Asynchronous I/O

Asynchronous (non-blocking) I/O lets a program issue an I/O request and keep doing useful work instead of blocking until the request completes.

Why?

A blocking read() wastes the zillions of CPU cycles the hardware could do while waiting on I/O. Threads mitigate this, but bring their own costs: race conditions, per-thread stack overhead, and hard limits on max threads.

Two ways to find out whether I/O is ready:

  • Pollingselect, poll, epoll on Linux; kqueue on BSD/macOS; IOCP on Windows. The mio crate (from tokio) abstracts these.
  • Interrupt — signals on UNIX.

With mio, the pattern is: create a Poll, register event sources (e.g. a TcpListener) with a token, then loop on poll.poll(&mut events, timeout), matching events by their token.
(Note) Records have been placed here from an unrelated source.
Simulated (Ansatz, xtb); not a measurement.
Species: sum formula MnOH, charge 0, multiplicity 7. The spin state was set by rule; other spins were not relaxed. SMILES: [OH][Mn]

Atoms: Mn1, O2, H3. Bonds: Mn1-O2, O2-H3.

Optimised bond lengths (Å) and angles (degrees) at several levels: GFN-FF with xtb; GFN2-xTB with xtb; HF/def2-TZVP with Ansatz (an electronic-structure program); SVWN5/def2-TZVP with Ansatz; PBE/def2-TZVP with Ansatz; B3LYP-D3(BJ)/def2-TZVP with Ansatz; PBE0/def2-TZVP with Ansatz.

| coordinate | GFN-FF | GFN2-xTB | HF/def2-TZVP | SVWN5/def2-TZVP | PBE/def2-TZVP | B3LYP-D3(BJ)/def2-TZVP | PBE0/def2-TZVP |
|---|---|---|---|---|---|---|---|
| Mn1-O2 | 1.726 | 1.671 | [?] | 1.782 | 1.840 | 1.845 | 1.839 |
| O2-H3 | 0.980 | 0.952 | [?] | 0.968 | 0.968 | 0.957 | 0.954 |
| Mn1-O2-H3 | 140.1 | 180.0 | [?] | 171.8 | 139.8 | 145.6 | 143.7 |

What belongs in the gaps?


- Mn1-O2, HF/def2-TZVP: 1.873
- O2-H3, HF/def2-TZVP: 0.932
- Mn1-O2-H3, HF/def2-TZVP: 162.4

Four server models (increasing scalability):

  1. Blocking I/O, 1 process per request (old Apache). Simple; overhead caps around 10k.
  2. Blocking I/O, 1 thread per request. Lighter; adds race conditions.
  3. Async I/O, thread pool + callbacks.
  4. Non-blocking I/O, thread pool multiplexed with select/poll, event-driven — each thread handles many connections.

libcurl provides two interfaces: easy (synchronous, single request) and multi (asynchronous, many requests dispatched together via perform() and wait()). A multi handle can manage thousands of connections.